I think this answers your question, but I'm not entirely sure. Hopefully some bits of it are useful to you--let me know!
I think, first and foremost, you have a bit of confusion regarding the two uses of the word 'differential' here.
On one hand, when you speak of the differentials as $g=\dim H^0(X,\Omega^1_{X/\mathbb{C}})$ you're speaking of algebraic differentials on $X$. It follows from the general philosophy of the GAGA principle (although there is a simpler proof in this special case) that if $X^\text{an}$ denotes the analylitification of $X$ (i.e. the Riemann surface associated to $X$), then $H^0(X,\Omega^1_{X/\mathbb{C}})$ coincides with $H^0(X^\text{an},\Omega^1_{X^\text{an},\text{hol}})$. In other words, the algebraic differentials on $X$ correspond to the holomorphic differentials on $X^\text{an}$.

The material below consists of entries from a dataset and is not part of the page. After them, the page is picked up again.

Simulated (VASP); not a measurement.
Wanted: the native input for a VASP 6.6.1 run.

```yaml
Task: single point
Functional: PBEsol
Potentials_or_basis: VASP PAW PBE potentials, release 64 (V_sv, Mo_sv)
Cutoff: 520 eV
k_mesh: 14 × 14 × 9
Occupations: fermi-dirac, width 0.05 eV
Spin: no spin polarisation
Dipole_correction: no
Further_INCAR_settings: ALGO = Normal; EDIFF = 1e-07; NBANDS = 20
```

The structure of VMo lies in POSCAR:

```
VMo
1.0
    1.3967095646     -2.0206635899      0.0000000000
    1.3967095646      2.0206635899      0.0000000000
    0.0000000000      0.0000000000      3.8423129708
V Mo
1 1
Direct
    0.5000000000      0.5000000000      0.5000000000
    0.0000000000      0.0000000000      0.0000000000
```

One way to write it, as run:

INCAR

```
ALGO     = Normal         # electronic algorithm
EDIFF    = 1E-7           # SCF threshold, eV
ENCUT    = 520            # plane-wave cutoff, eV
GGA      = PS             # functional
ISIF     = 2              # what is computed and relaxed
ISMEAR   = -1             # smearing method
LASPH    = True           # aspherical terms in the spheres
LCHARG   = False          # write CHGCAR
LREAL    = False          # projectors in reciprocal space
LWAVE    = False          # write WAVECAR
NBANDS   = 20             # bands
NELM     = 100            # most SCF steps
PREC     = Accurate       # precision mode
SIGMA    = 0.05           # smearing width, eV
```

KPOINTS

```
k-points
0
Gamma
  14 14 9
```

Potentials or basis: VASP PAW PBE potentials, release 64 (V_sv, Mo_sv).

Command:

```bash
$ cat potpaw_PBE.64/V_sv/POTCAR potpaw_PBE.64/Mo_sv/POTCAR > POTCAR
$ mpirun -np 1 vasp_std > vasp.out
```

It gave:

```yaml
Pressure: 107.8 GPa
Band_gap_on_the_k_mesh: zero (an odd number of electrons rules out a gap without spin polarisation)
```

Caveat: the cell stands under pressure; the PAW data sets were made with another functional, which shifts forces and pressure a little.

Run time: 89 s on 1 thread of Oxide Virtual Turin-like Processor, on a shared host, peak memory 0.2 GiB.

On the other hand, when you speak of de Rham cohomology, you are thinking of the smooth differentials on $X^\text{an}$ (thought of as just a smooth real manifold here). Indeed, the statement
$$H^i_\text{sing}(X^\text{an},\mathbb{R})\cong H^i_\text{dR}(X^\text{an})$$
(known as de Rham's Theorem) involves purely the smooth (real) manifold structure of $X^\text{an}$, not its complex structure.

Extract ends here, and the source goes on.